Oh those poor Russian people, applauding Putin when times were good, cheering the increase in Russian might, cheering the annexation of Crimea, rah rah rah. Oh no, Putin has gone into Ukraine, who could have seen it coming!?! It's all bullshit, they cheered him on. Putin's popularity went way up with the annexation of Crimea, so he's doing it again on a greater level, he's repeating what worked last time with the Russian people - they love conquest and the return of glory for the Russian empire. These are important beliefs of the Russian culture and Putin is very aware of that. Putin fed them endless images of strength, all those ridiculous photos of him pretending to be strong doing a thing, it was all propaganda for his people (now ask yourself why it worked, why that propaganda; because Putin understands very well the Russian culture and what to feed it).

They are responsible.

Would you say in the same vein that North Koreans are responsible for the dictatorship they are living in?
To the same degree that russians are responsible for the political regime they live under -- it's the result of their inactivity and tolerance of the horrific things that are happening right now, no?

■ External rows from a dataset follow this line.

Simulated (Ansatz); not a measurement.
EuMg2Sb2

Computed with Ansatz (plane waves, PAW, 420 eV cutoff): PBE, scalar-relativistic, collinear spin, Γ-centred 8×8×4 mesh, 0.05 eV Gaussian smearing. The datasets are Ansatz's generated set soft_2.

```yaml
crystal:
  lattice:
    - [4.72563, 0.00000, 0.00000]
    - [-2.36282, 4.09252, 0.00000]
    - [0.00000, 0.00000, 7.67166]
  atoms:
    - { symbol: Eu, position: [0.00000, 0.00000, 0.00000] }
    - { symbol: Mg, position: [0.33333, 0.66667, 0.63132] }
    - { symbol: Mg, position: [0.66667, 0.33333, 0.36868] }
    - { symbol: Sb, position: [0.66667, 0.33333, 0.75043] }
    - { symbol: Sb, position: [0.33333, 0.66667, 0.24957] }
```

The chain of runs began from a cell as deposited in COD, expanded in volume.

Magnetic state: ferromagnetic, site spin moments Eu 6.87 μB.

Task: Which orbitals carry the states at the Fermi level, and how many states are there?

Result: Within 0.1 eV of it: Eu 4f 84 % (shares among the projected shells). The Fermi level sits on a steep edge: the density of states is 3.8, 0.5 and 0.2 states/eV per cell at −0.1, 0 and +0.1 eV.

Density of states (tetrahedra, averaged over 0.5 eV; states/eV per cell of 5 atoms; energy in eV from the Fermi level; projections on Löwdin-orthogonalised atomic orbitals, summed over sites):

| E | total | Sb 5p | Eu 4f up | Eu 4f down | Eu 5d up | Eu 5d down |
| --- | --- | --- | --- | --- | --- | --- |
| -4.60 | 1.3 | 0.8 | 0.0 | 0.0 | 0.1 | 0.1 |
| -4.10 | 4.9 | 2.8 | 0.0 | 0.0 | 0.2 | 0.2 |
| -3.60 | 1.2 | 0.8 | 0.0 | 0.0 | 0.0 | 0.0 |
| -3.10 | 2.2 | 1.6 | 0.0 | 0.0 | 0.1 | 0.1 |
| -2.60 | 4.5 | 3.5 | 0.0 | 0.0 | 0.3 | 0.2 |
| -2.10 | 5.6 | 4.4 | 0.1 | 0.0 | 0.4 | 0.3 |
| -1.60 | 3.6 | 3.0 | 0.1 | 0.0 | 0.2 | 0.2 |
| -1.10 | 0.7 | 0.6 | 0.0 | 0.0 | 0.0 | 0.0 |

Of course if you're in North Korea, it's much much harder (if possible at all) to do anything. But unless russians wake up soon, they're heading in the same direction as North Korea for sure.

So they should act before they become North Korea, act whilst they can

And western people are responsible for a culture that colonizes half the world. Why do you always escape punishment?
ColonizeD half the world.

There've been empires for many thousands of years, and for a number of decades now (we can't say a century yet), there haven't really been any. There've been foreign interventions and neo-colonialist activities and exploitation, but on the grand scale, and relative to all of the past, you have to be honest and admit the worst is over. There's a complete culture shift in countries like Britain and France which, by the way, have a large number of immigrants, and specifically from their ex-colonies. These folks vote, and without a large amount of propaganda, people don't readily want to bomb other countries.

Point is, there is a lot less rampant hawkish nationalism than there was in the middle of the 20th century, where the mores were very different as was the foreign policy. We're not perfect, but we've evolved.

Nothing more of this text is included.